FORWARD-LOOKING STATEMENTS
Certain statements contained in this prospectus supplement, and in certain documents incorporated by reference in this prospectus supplement, constitute forward-looking statements as defined in applicable Canadian and U.S. securities laws. These statements relate to, but are not limited to, the Company’s
expectations, intentions, plans and beliefs. All statements other than statements of historical fact may be forward-looking statements. Forward-looking statements are often, but not always, identified by use of words such as “seek”, “anticipate”, “contemplate”, “continue”, “plan”, “will”, “budget”, “target”, “believe”, “estimate”, “may”, “potential”, “intend”, “could”, “expect” and similar expressions or the negative thereof or variations thereon. In particular, but without limitation, statements contained under the headings “Use of Proceeds’’ and “The Offering” in this prospectus supplement, under the headings “General Development of the Business”, “Principal Property–The Dolores Property”, “Sonora Properties”, “Specialized Skill and Knowledge” and “Material Contracts” in the AIF for the year ended December 31, 2008, under the headings “The Dolores Mine”, “Measured and Indicated Resources and Inferred Resources”, “Exploration and Development Properties” and “Capital Resources and Liquidity” in management’s discussion and analysis for the year ended December 31, 2008, and under the heading “Outlook” in management’s discussion and analysis for the three and six month periods ended June 30, 2009, all as incorporated by reference herein, constitute “forward-looking statements’’.

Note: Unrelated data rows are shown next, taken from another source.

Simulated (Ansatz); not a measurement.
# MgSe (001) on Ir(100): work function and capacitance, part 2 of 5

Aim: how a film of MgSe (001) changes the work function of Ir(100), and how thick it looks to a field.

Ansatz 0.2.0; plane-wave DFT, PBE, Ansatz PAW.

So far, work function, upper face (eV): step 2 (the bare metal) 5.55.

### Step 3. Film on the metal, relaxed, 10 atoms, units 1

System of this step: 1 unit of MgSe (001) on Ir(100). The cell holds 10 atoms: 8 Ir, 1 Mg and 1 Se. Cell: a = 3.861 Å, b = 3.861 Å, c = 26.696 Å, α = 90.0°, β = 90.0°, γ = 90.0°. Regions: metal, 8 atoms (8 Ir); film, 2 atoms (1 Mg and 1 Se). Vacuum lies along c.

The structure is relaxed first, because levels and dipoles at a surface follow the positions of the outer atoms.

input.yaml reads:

Such statements reflect the Company’s current views with respect to future events and are subject to risks and uncertainties, both known and unknown, and are necessarily based upon a number of estimates and assumptions that, while considered reasonable by the Company, are inherently subject to significant business, economic, competitive, political and social uncertainties and contingencies. Many factors could cause actual results, performance or achievements to be materially different from any future results, performance, or achievements that may be expressed or implied by such forward-looking statements, including, among others, those which are discussed in the “Risk Factors” section beginning on page 21 of the annual information form of the Company for the year ended December 31, 2008, dated March 10, 2009 (the “AIF”), as incorporated herein and which is available on SEDAR at www.sedar.com and in our filings with the SEC at www.sec.gov.
The estimates and assumptions of the Company contained or incorporated by reference in this prospectus supplement which may prove to be incorrect, include, but are not limited to: (1) there being no significant disruptions affecting operations, whether due to labour disruptions, supply disruptions, damage to equipment, inclement weather or otherwise; (2) permitting and development proceeding on a basis consistent with the Company’s current expectations; (3) the exchange rate between the Mexican peso, the Canadian dollar and the U.S. dollar being approximately consistent with current levels; (4) certain price assumptions for gold and silver; (5) prices for and availability of reagents, fuel oil, electricity, parts and equipment and other key supplies remaining consistent with current levels; (6) production forecasts meeting expectations; (7) the accuracy of the Company’s current resource and reserve estimates; and (8) labour and material costs remaining consistent with the Company’s current expectations.Should one or more of these risks or uncertainties materialize, or should assumptions underlying those forward-looking statements prove incorrect, actual results may vary materially from those anticipated in such forward-looking statements.
In particular, recent unprecedented events in global financial and credit markets have resulted in high market and commodity volatility and contraction in credit markets. These on-going events, among others, could impact forward-looking statements contained in this prospectus supplement and in the documents incorporated herein by reference in an unpredictable and possibly detrimental manner.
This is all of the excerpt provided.